Rory Clements was one of the writers I was due to introduce, his talk being entitled Hitler’s Secret: Reimagined histories. I was keen to meet him as I’m working on a 1930s thriller in a similar arena to his Tom Wilde series. There are now four novels about the Cambridge Don, an American historian specialising in the Elizabethan spy network. It’s amusing to observe that Clements is getting double value from the research he did for his John Shakespear series set in Elizabethan England, of which a TV series is in development. I had pleasure to see him presented with the CWA Historical Dagger in London in 2018 for Nucleus and last year I was able to read a pre-publication proof of the fourth Tom Wilde thriller Hitler’s Secret which has now been published by Head of Zeus.

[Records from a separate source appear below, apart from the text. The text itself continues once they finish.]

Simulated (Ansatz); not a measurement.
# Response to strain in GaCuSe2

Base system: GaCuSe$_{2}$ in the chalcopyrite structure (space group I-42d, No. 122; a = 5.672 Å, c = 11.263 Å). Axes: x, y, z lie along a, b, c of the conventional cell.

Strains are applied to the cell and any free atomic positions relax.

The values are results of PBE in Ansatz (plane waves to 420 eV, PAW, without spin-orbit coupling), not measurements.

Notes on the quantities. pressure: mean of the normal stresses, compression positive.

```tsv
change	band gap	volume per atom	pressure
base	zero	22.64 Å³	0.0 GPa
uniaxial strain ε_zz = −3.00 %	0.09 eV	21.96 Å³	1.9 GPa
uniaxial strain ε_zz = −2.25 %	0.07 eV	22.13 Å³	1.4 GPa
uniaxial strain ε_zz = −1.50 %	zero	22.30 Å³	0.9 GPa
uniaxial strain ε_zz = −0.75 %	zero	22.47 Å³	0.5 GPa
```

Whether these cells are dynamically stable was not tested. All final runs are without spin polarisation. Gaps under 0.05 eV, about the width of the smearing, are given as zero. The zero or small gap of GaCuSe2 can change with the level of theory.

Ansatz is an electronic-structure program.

The Alderney festival mixes historical fiction with non-fiction, and the Sunday morning slot should have seen Roger Moorhouse talking about Poland’s September Campaign of 1939: the Forgotten campaign of WW2. Moorhouse has published a number of books on modern German history, including the intriguingly titled Killing Hitler about the various plots to kill the Fuhrer. Moorhouse’s most recent publication, First to Fight: The Polish War 1939 was named among books of the year for 2019 by BBC History Magazine and The Daily Telegraph, and shortlisted for the Duke of Wellington Medal for Military History 2020. So much has been written about WW2, but the Polish campaign is most often passed over in the introductory sections of histories keen to get onto the Fall of France, so it was a talk I regret having missed.

I know nothing about the history of the Philippines, so was amused to be invited to introduce Miguel Angel Lopez de Asuncion speaking about The last of the Philippines: myth & reality of the siege of Baler. Cue some very rapid reading-up on the internet! Miguel is a historian who has concentrated for 20 years on the ‘last of the Philippines’, the Spanish heroes of the siege of Baler in 1898. He was historical advisor on the 2016 film 1898; Los Ultimos des Filipinos which is the latest cinematic treatment of the story and now available on Netflix. The siege of Baler was a ‘last stand’ epic akin to the much more famous Alamo; fifty Spanish troops holding out in a church for 337 days whilst surrounded by Filipino rebels. I read just enough to effect my introduction, but not enough to spoil the ending, so I’m still intrigued by what we might have heard.

My fourth event was to have been a panel together with Miguel, Rory Clements, and Antonia Senior. Antonia is a journalist with a trio of standalone historical novels under her belt. The latest is The Tyrant’s Shadow (2017) published by Corvus and set in the aftermath of the English Civil War. We were to have discussed The Past is a Foreign Country; challenging historical perspectives. Historical interpretation is not static, and with changing cultural, social, and political influences, historians constantly revisit the past. A talk that might have been, and still might be one day. It is to be hoped that as the world transitions towards the ‘new normal’ the Alderney Literary Festival will return.